There is a debate over whether crafts are considered art. Quilting, needlepoint, knitting, photography, and pottery are some examples of handiwork that are at the heart of the debate. To some, craft is work and the creation of objects, while art expresses emotions and vision. Craft is a learned skill, where art is a merited expression. The judgment on defining what is an art vs. what is a craft is fascinating and reflects the values of the beholder. There are actually scientific charts available online to help one define something as an art or craft, if the line is blurred for you.
It is comfortably blurred for me. There seems to be a status associated with creating art that is not awarded to creating a craft, and that is the line I cannot see so clearly.
In a late-night conversation with a friend on Sunday, I was taken aback by my friend’s, “right is right and wrong is wrong” view of the world. This is one person’s perspective, but this clear-cut view has not been as simple for me.
She asked for an example where I could point out a blurred space. I gave an example from our conversation where the judgment of right and wrong was dependent on the eye of the beholder. Both parties could be judged as right and both could be wrong. My friend was able to disagree, then dissect the example and find a place of blame, therefore clearly defining what was right and what was wrong.

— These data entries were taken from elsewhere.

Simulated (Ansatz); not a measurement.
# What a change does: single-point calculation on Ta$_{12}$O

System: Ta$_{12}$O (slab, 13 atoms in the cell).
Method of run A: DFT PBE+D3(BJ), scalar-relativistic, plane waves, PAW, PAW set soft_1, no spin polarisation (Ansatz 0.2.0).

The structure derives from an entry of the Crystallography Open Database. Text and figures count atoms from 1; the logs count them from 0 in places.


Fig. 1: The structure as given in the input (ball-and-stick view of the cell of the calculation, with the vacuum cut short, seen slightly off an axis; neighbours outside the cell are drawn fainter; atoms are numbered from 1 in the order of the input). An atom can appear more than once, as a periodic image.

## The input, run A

This conversation was born from several threads in our lives, including our personal relationships with friends, family and the unsettling shooting in Willowbrook, which cast a long shadow on the Juneteenth holiday.
Still ringing with the “right is right, wrong is wrong” discussion the night before, I caught Chicago Mayor Brandon Johnson’s press conference yesterday where he highlighted the creative efforts to transform monuments in Chicago, using art and community to organize public narratives that redefine space as “oppressors who seek to dominate go after their art, history and culture.”
I envy my friend’s ability to see the world in such a dichotomy. Perhaps she sees me as a broken compass, unable to gauge at times what is right and what is wrong. Perhaps it is my conflict-avoidant personality, or maybe the act of judging itself brings conflict, or maybe it’s the judgment’s execution of “justice” that unsettles me.
What I do know and can say confidently is that being unsettled is my normal state, and art does have healing powers. I am inspired by Chicago’s community re-imagination of public monuments and efforts to re-engage public spaces and narratives. The act of creating art or a craft has the power to transform.
Back here in Forest Park, a small group of us meet at the Community Center on the third Wednesday of every month at 7 p.m. for what is informally known as “craft club.” Formally it is called Creative Collective, and is a space open to all locals who have a portable craft or art that they can work on with others. This is a group, very informal, where people bring their glue, thread, yarn, whatever medium they are working with, to share a collective creative space. Some come empty-handed with only the intent to create conversation.
This group is open to all. I formally invite you to come create and share space in our local community center, and I welcome your perspective on whether we are creating art or craft.